Field Report: Marigolden

In the hands of Field Report’s Chris Porterfield, the word “home” starts shaping itself into something that signifies far more than just a dwelling or a town.
Field Report’s second album, Marigolden, finds Porterfield writing about home with such yearning and fiery certainty that the word seems much bigger, weighted with nuances and multi-layered significance. In the context of the 10 emotionally vulnerable songs that make up the record, home stands in for everything that is right—or should be right—in the world.
It’s evoked most explicitly, in terms of being homesick, in “Home (Leave The Lights On)” and “Cups and Cups,” but it’s more than just a physical place. The themes that emerge throughout the album—indecision, displacement, personal limits, grief and, most centrally, sobriety—all reflect the idea of home as the origin, the right fit, protective and familiar and ultimately the calm center of life’s storm.
“The body remembers what the mind forgets,” sings Porterfield on “Home,” a line that could reference the tolls of heavy drinking just as easily as a deep-seated desire to reconnect with the comforts of home. In both instances, that line (and many like it) points to the differences between this record and the 2012 debut, Field Report.
A former bandmate of Bon Iver’s Justin Vernon and Megafaun’s Brad Cook, Phil Cook and Joe Westerlund, Porterfield had left music behind in favor of stable full-time work and marriage. But over the years, he kept writing songs. The lyrics on Field Report are imaginative, detailed and highly literate, creating character-driven songs, sketches that reinforce their narratives with imagery that coalesces into a remarkable sense of place.
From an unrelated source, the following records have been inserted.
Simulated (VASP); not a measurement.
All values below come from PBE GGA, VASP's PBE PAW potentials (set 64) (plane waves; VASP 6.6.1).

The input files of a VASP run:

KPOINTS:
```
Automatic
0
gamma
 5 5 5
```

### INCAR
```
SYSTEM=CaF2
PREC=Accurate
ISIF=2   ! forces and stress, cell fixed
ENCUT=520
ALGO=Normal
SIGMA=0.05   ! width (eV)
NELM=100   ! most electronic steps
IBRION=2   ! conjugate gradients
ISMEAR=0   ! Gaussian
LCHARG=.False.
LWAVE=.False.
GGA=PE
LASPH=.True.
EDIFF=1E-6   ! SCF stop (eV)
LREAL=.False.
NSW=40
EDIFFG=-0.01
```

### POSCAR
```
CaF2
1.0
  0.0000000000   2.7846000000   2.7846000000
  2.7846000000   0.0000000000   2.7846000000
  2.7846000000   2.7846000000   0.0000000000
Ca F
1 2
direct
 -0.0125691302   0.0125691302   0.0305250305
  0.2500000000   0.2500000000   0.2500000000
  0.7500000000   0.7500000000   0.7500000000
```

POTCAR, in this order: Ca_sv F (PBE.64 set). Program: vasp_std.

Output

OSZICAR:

The best of them packed huge emotional conflicts into the tight spaces of songs. Like a scant few others, Porterfield’s songs can have the impact of fully formed short stories, but in only a couple hundred words. “Taking Alcatraz” follows a nameless character through an arc of decision and regret, having been invited to take part in the 1969 Native American occupation of Alcatraz, yet decides, scared, to stay behind, watching guiltily from a distance. “Fergus Falls” uses the recurring dream about an icy freefall to stand in for a woman’s own diverted hopes.